USING A HASHTAG NO ONE ELSE USES.

This is my pet peeve, it really makes me cringe. You’re using a hashtag no one else is using to promote your blog or brand (not conference)? And you’ve been using it since 2014? Time to clean house. Think about why you’re using it:  The marketing manager before me used it, we thought it was a cool way to promote the brand, we thought it was a cool way to promote the blog… The thing about a hashtag is that it’s a conversation, and if you’re having it alone – it’s less of a conversation than a broadcast that no one is listening to. Give it a break for now, you could be utilizing more effective characters in your Tweets.

NEW TO YOUR JOB AND NOT SURE WHAT YOUR INDUSTRY HASHTAGS ARE?

Ask your team for relevant keywords, and type them into Twitter. If you have industry lists in your Twitter account, see if any of influencers use particular hashtags and start to test them out. If you don’t have lists, jump in and read a bunch of industry articles and if the writers or the people in the articles are on Twitter, see what hashtags they use. Keywords will lead you to relevant accounts on Twitter as well. Check out a few to see what hashtags they use. Test and see which hashtags resonate with your audience. Identify 5 relevant hashtags to keep in your arsenal that will always or usually work with your content. These are usually synonymous with your website keywords. Don’t forget to be open to use others when appropriate, say you’re posting content which is slightly different from your norm but still of interest to your audience. Note: A hashtag that is popular now will change as the industry changes.

WHEN TO USE OTHER PEOPLES’ HASHTAGS? ALL THE TIME!

The content you create – whether it’s a white paper or a Tweet – needs to be crowd sourced to be effective. That means you’re using keyword and social research to figure out what your personas’ in your industry want and need. The same thing goes for a hashtag. You want to be joining the conversation as often as possible and an easy way to do so is using hashtags. So that means taking the journey we just did to optimize Tweets with hashtags – PLUS keeping an eye open to new hashtags too. Hashtags can lead you to new people to follow, new content and eventually new customers. If you’re ever unsure about a word’s meaning NEVER use it. Wikipedia and dictionaries are great – but best practices would entail you should check in with your product team or seasoned sales team member. They may have insight that can help. Using hashtag that only those “in the know” use can be powerful as only very relevant people will be using it.

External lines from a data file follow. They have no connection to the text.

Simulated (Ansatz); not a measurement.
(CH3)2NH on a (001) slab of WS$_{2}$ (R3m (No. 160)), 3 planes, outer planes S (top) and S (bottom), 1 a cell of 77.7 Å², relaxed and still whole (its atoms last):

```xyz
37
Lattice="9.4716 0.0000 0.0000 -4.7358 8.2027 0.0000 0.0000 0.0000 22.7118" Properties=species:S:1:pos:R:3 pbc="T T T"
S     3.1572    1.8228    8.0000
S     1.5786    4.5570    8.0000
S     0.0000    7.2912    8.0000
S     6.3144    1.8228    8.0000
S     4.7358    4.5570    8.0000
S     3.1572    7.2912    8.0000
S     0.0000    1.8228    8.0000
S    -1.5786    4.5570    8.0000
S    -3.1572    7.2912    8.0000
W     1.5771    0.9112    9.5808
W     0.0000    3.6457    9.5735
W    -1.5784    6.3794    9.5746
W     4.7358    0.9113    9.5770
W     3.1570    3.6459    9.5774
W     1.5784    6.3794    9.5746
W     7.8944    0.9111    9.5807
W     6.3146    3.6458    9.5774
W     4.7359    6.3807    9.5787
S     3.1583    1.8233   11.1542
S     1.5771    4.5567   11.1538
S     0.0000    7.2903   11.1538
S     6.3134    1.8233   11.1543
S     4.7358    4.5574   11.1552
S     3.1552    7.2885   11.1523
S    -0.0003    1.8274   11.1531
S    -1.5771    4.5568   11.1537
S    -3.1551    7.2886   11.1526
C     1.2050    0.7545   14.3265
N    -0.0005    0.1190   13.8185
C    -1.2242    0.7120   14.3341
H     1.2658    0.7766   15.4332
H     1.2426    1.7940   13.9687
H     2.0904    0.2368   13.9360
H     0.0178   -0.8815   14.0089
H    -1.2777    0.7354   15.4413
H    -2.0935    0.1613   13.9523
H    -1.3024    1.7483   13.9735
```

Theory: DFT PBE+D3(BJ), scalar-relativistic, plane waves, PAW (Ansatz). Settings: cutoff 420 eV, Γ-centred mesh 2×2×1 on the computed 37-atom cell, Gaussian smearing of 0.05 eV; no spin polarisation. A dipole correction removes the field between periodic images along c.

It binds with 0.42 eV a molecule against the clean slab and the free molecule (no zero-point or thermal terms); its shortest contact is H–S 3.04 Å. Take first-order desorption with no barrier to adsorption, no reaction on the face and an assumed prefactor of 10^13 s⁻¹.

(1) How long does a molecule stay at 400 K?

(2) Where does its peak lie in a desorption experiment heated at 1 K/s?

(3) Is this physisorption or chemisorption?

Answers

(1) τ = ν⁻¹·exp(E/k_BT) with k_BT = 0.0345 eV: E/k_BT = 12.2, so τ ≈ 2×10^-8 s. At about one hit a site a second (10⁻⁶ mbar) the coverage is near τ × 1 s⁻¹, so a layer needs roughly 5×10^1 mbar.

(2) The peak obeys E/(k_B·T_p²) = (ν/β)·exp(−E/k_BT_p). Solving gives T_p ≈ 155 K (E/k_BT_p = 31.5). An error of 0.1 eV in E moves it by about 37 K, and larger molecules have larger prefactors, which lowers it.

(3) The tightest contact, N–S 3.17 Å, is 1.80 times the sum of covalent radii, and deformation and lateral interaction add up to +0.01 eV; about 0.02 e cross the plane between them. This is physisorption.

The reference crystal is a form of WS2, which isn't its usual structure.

WHEN TO USE YOUR OWN HASHTAG

Best Practices are that you should really only “make up” hashtags for conferences or contests. Hashtags have been around since the late 2000s so I think we all know some ground rules about creating them:

  •  Not too long, not more than 2 words strung together is a good rule
  • For conference hashtags, using the commonly used acronym for it makes sense.
  • For new conference hashtags, if you can actually have a word or what sounds like a word, this is more effective than multiple consonants strung together
  •  Using the year in the hashtag – SXSW16 – heightens excitement and interest
  •  Make sure you’re not using an offensive word. The surprising thing though is that most of us seem to forget one of the most important things about creating our own conference hashtags – checking to make sure no one else is using them. If you absolutely need to, it’s probably ok to use a hashtag that a very small, one person company uses for an event 5 months after yours. If a huge company like Salesforce or Cisco is using it, don’t use their hashtag – no matter when their event is held.

HOW TO PROMOTE HASHTAGS

Live Tweeting updates from live sessions at company events can increase hashtag use by 40%.  ReTweeting all mentions of your conference or brand hashtag both says a big “Thank You” to those who support you, and creates an awesome buzz in your Twitter feed.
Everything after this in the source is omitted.